In conjunction with the tenth OSSA (Ontario Society for the Study of Argument) conference, CRRAR will offer a summer institute on multimodal arguments.
One trend in the development of argumentation theory is an increasingly broad conception of argument which recognizes (among other things) the use of “multi-modal” elements – images, music, and other non-verbal components – as key components of many arguments. In this course we consider the questions that this raises. (more…)
CALL for PAPERS
ASSOCIATION for INFORMAL LOGIC and CRITICAL THINKING [AILACT]
AILACT will convene a session of paper presentations and discussion during the APA Eastern Division Meeting in Atlanta, GA during 27-30 December 2012 to meet in the Marriott Atlanta Marquis.
While we are requesting papers that treat a broad range of topics relating to informal logic and critical thinking, as continuing focal points within the modern argumentation movement, we are especially interested this round to invite papers treating themes relating to the teaching and role/s of critical thinking in academia.

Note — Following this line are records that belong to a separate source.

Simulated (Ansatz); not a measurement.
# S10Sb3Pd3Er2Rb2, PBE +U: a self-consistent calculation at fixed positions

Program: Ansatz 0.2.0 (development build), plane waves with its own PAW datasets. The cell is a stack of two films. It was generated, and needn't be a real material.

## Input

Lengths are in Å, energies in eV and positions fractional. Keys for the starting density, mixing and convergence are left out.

In recent months there has been an elevated discussion about the importance of cultivating critical thinking skills in core and general education curricula. These discussions have responded to some skepticism about teaching higher order critical thinking skills, that somehow doing so undermines authority and core social values. In this connection, we are asking for paper submissions treating such topics as (but not limited to) that might be thought to full (loosely) under the rubric of applied epistemology:
- Successful or unsuccessful pedagogic strategies for teaching CT skills
- Whether and in what ways CT skills are discipline specific
- Successful assessment practices and strategies for teaching CT as an institutional or discipline learning goal
- How student proficiencies with CT skills are measured
- What students say about their experiences with CT and the means used to gather information
- How CT skills and information literacy skills are similar or different; on the relationship between CR skills and IL skills in student learning
- Whether CT skills should be scaffolded throughout the undergraduate curriculum; how CT skills could effectively be scaffolded throughout the undergraduate curriculum
- Is teaching CT skills subversive?
Again, while we encourage persons to submit papers relating to teaching critical thinking, our call for papers is open to any topic within informal logic and critical thinking.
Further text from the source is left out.